Methow Valley Irrigation District to respond to Ecology's claim of violation

By John Hanron - Methow Valley News

Methow Valley, WA - 2/6/02 - The Methow Valley Irrigation District (MVID) is preparing to respond to a state Department of Ecology claim that the district is in violation of state and federal pollution laws.

Taking an unusual tact, Ecology claims in its Dec. 27, 2001 notice of violation that the MVID is polluting the waters of the Twisp River by inefficiently diverting water from the streamflow.

MVID attorney Richard Price said Ecology’s action was disappointing, coming at a time when the district was nearing agreement with other parties to a negotiated plan of operation that would satisfy irrigators, Indian tribes and state and federal agencies. He characterized the notice of violation as a thinly veiled attempt to undermine the district’s water rights and force it to accept a rehabilitation plan preferred by Ecology.

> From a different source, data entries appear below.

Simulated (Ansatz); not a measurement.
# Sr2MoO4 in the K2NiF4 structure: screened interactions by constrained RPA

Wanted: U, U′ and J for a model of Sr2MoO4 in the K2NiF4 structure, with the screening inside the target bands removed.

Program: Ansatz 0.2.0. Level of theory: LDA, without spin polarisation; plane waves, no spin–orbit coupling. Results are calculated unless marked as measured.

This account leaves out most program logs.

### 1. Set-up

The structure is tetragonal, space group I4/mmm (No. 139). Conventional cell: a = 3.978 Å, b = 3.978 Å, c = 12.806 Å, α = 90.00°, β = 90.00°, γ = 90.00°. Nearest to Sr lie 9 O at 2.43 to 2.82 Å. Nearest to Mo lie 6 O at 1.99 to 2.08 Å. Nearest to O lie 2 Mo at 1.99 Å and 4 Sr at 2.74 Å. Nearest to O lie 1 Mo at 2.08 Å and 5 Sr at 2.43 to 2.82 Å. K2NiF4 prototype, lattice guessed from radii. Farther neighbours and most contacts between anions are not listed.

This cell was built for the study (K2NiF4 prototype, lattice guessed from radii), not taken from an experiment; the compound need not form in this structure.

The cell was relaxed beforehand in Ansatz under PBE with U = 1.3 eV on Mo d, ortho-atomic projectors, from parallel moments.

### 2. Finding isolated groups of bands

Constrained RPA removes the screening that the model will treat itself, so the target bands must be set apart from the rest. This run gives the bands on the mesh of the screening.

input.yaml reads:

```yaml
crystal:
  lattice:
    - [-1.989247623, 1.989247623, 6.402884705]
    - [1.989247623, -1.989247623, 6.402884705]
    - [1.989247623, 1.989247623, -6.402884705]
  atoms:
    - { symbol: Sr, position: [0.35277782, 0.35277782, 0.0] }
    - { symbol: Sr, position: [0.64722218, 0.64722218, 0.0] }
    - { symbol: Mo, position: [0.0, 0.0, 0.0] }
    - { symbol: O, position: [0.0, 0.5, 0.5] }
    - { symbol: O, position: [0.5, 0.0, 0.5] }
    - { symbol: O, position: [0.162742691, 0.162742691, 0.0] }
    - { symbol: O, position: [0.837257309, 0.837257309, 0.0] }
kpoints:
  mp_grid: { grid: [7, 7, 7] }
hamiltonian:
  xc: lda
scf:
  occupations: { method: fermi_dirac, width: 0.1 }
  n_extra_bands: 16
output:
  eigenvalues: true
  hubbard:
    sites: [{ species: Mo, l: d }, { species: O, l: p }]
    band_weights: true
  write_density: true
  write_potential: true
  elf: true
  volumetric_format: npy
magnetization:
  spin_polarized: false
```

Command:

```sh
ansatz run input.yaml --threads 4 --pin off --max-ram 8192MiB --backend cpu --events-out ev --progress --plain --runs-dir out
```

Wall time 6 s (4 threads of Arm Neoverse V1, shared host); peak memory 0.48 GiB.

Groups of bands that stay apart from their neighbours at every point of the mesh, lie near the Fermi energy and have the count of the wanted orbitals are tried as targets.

Ecology’s Thomas Tebb, head of the water quality program of the central region, denied that the agency was trying to force the district to do anything but stop withdrawing more water from the Twisp River than was healthy for the river.

"That’s not the basis of our action," he said. "We are trying to achieve compliance with the federal Clean Water Act as well as our own state water laws to prevent degradation of water quality on the Twisp River."

Ecology claims that MVID loses 70 percent to 90 percent of the water it diverts to "infiltration and operational spill." It further claimed that an Ecology inspector visited the district’s Twisp River diversion on Aug. 20 and Sept. 28, 2001 and has documented that the district has diverted "nearly the entire flow of the river on at least two days."

Decreasing streamflow that drastically, states Ecology, is akin to polluting the river.

Tebb said he was only aware of one other case where Ecology used pollution laws to address compliance with water quantity issues.

The notice of violation, he said, was a joint effort of the DOE’s water quality program and its water resources program, which also focuses on water quantity.

MVID had been given 30 days from the Dec. 27 notice to respond, but Price said the board just considered the first draft of the response at a meeting Monday (Feb. 4).

He said he expected the response to be "an epistle," a lengthy, detailed response pointing toward all of the work that the district has completed to come into compliance with state and federal water laws.

"It’s unfortunate that Ecology is trying to bring pressure at this time when facilitation of trying to reach an agreement is close at hand," Price said. "It is polluting the waters, if you will, of what the district is trying to do."

Tebb said the agency is considering its next move, since it hadn’t heard from the district by the 30-day deadline.

"We want to work with them to the degree that we can, and to the degree that they are willing, to rectify the situation," he said.

While the Yakama Nation and some agencies want the district to abandon its surface diversion on the Twisp River, the district maintains that a total switch to wells and pumping stations would be prohibitively expensive. It is pushing for a partial move to wells, maintaining surface diversions for high-flow periods of the irrigation season.